FY2013 Budget Development
(For budget information prior to FY2013, visit our budget archives.)
The fiscal environment
The most challenging economic conditions in more than a generation have magnified already intense financial pressures on our budget. The federal stimulus has ended, and Congress has not reauthorized $10 million in education jobs funding that supported more than a hundred positions in FY12. In addition, reductions in federal Title I funding and a drop in projected state appropriations will combine to create a $21 million negative fiscal impact in FY13.
Even before the recession began in 2008, we knew we would have to confront at least four major trend lines that were drawing resources away from our classrooms:
- Health care: The city’s efforts last year to renegotiate health insurance structures will result in a small savings of approximately $47,000 in FY13 compared to FY12. Given the fact that benefits consume approximately 15 percent of our budget, this is a significant accomplishment. It is worth noting that the rise in health insurance costs will resume in FY14 by an estimated $7.7 million.
- Salary increases: Salaries represent 65 percent of our budget and are increasing. Approximately 9 in 10 BPS employees are represented by a bargaining unit. Adjustments are difficult even during economic emergencies. The step-and-lane system, previously negotiated cost of living adjustments and longevity pay mean that most of our employees receive at least two types of salary increases every year, regardless of the economy. These increases come with no consideration of student performance or budget challenges. In FY13, we project an $11 million increase in employee step increases.
- Transportation: A majority of our students rely on bus transportation to get to school every day. BPS also provides – and pays for – bus transportation for charter school, private school and parochial students who are not enrolled in the Boston Public Schools. State law requires BPS to drive charter school students to their schools even if they are outside their home zone, which is a much higher level of service than is provided to most students in BPS. Transportation costs are expected to rise by $2.6 million in FY13 and $20.3 million in FY14 as the number of charter school students in Boston increases.

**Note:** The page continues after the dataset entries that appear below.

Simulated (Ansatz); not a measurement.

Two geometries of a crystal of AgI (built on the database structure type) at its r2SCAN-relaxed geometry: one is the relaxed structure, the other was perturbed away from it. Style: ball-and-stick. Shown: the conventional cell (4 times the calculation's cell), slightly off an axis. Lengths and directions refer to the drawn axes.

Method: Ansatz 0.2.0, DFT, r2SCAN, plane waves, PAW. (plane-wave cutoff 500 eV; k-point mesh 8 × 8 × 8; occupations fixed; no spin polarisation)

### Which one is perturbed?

- Charter schools: The enrollment cap is gradually increasing and more students are expected to move into public charter schools, which means additional costs for BPS (such as transportation) even as money is diverted from our system. This requires BPS to become more competitive even as our relative resources decline.
Despite these challenging times, BPS has increased the graduation rate to the highest level it has ever been. Our drop-out rate is the lowest it has been in more than 20 years, and our students are outperforming their urban peers in nearly every measure. The achievement gap is narrowing, and we are leveraging additional resources and new authority to turn around underperforming schools. We are leading the national conversation about Common Core standards and our influence helped secure tens of millions of dollars in federal Race to the Top funds for Massachusetts.
We must protect this progress and continue the improvements outlined in the Acceleration Agenda. This year, we face new challenges and opportunities as the financial landscape shifts again.
Source documents
- FY13 preliminary budget summary
- FY13 preliminary budget presentation
- FY13 preliminary account code budget (.xls)
- FY13 preliminary program code budget (.xls)
- FY13 preliminary budget by source of funds (.xls)
- FY13 preliminary individual school budgets, under weighted student funding model (.pdf scan, large file)
- FY13 preliminary WSF school budgets (.xls)
- FY13 preliminary WSF budget variances (.xls)
- FY13 preliminary WSF by pupil averages (.xls)
- FY13 preliminary summary of soft landings (.xls)
At the direction of the School Committee and the Superintendent, BPS launched “Redesign and Reinvest” in 2010. This ongoing effort will protect our academic progress by permanently closing the budget and capacity gaps that direct dollars to buildings and rising costs, rather than to students, high-quality teachers and classrooms. Redesign and Reinvest addresses key challenges.
The School Committee vote in December 2010 to close and merge some schools created flexibility to fill empty seats while eliminating administrative overhead and positions. In 2011, our Facilities Plan expanded access to high-performing schools and directed funds for renovations and relocations so these successful programs could accept more students in the 2012-2013 school year and beyond.
FY13 will be the second year of our weighted student funding formula, which we developed with a two-year time frame in mind. This year, as last year, we are supporting schools in the transition to the new system to mitigate some of the budget impacts that would have occurred had the change been implemented in a single year.
The other important reforms in our ongoing reform process are underway but will take time. Our collective bargaining team has met with the leaders of our teachers union more than thirty times to discuss contract reforms. In his State of the City address last month, Mayor Thomas M. Menino called on the community to develop a new school choice plan this year that will help students attend schools closer to where they live. As you will see in this budget, we are also continuing to streamline central services with an eye toward efficiency and stronger service delivery for families and schools. These critical changes will improve outcomes for students and create more high-quality options while putting BPS on a path to financial predictability and stability.
FY2013 budget details: Improvements to school quality and equity
Investments in school improvement
- The FY13 budget is the third and final year of state-funded support of 11 Turnaround Schools. These funds are primarily used for an extended school day. Our ongoing negotiations with the Boston Teachers Union include calls for affordable flexibilities around extended days for all schools.
- As part of the School Improvement Grant, BPS will also make additional investments in literacy coaches for low-performing schools
- Continued expansion of access to AP, IB, honors and dual enrollment courses throughout the BPS school network
Reforming vocational education
- BPS will propose that Madison Park Technical/Vocational High School become an Innovation School, which would enable new flexibilities around scheduling and staffing. This effort is paired with an aggressive partnership strategy to raise external funds and collaborate closely with the local business community to provide real-world vocational and academic training for students. In 2012, BPS will revisit how our weighted student funding strategy can be adjusted to better support vocational programming through the existing school funding model.
Health and wellness
- This budget supports the hiring of five new school nurses to add to our existing team of 107 positions.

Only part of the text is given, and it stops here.